The Supreme Court may consider as early as Friday whether to take an appeal of one of the great antitrust abuses of recent decades, and the economic import is far larger than the electronic-books market that Apple is accused of rigging. The Justices ought to take the case to show that the law permits the innovation and new business models that power the modern economy.

The Justice Department claims that when Apple created the tablet computer with the iPad in 2010, it also conspired with the major publishing houses to increase e-books prices. The company hoped to inject competition into a retail space dominated by Amazon, which then sold nine of 10 e-books.

Amazon was buying e-books from the publishers wholesale and selling them below the wholesale price, losing a couple bucks on each transaction to attract consumers to its Kindle device and e-commerce business. This tactic displeased the publishers (including HarperCollins, a unit of News Corp. like the Journal). Apple offered the alternative of “agency” pricing, which delegates retail price-making to the producers of intellectual property within caps.

The agency model is legal and common in other industries. And neither the district court nor a fractured panel of the Second Circuit Court of Appeals found that Apple’s contractual terms were illegitimate. There is no suggestion that Apple sought to raise e-book prices, the alleged goal of the bookseller plot.

The company was instead keelhauled with a treacherous new theory of antitrust liability. Under a threat of financial ruin, the publishers copped to a settlement to so-called “horizontal” collusion—meaning, to translate the antitrust jargon, improper relationships among competitors in the same business. “Vertical” transactions occur with companies like Apple that operate at different industrial levels.

Justice contends that the horizontal scheme was somehow “facilitated” or “orchestrated” by vertical conduct that was perfectly legal on its own and in Apple’s independent interests. In other words, if there wasn’t a new digital bookstore and a new platform to consume content, there never would have been a conspiracy. Apparently the tech giant is guilty of price fixing, even though it didn’t attempt to fix prices, for having the nerve to enter a market commanded by a monopolist.

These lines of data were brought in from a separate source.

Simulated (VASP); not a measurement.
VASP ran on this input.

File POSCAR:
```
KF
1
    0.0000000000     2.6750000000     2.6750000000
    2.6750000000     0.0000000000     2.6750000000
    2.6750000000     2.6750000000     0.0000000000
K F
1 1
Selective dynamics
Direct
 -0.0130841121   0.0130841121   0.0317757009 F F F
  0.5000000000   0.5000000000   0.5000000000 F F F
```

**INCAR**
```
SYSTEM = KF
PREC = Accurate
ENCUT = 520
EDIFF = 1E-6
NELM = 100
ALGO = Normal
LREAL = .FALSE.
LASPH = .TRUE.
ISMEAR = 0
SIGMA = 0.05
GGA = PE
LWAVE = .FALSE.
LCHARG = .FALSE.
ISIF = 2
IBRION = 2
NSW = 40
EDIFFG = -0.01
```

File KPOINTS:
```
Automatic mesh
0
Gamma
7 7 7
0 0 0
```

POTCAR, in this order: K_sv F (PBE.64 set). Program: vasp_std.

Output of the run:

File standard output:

Even worse, the lower courts ruled such conduct “per se” illegal—a narrow class of violations that used to be reserved for actions that are so inherently nefarious they are automatically illegal. Most antitrust is supposed to be governed by a “rule of reason” standard, in which judges examine real-world evidence to see if competition has increased and consumers are better off.

In the case of e-books, average retail prices for the trade market that includes all titles fell to $7.34 from $7.97 in the two years after Apple introduced agency pricing. Over the same period average prices for best-sellers among the defendant publishers did climb modestly—but they’ve since plunged over the long run as competition has surged. Apple’s entry led to a profusion of more advanced tablet devices and an ecosystem that features many more titles and more digital-only and independent publishers.

The Second Circuit’s ruling that vertical arrangements can be per se illegal conflicts with a more rational 2008 decision out of the Third Circuit and a 2007 Supreme Court precedent. More to the point, allowing the decision to stand is a menace to the digital economy.

The U.S. digital innovation wave isn’t merely about technology but new forms of economic organization and distribution. Vertical arrangements include software and patent licensing or subscriptions to streaming video and music services. The Open Table app maintains vertical relationships with restaurants to make reservations. Are they “orchestrating” a dining conspiracy too?

The federal vendetta against the iPad and new, dynamic business models would be laughable were it not so dangerous. Justice should have stood down years ago, but Apple v. United States is the last chance to correct this antitrust malpractice.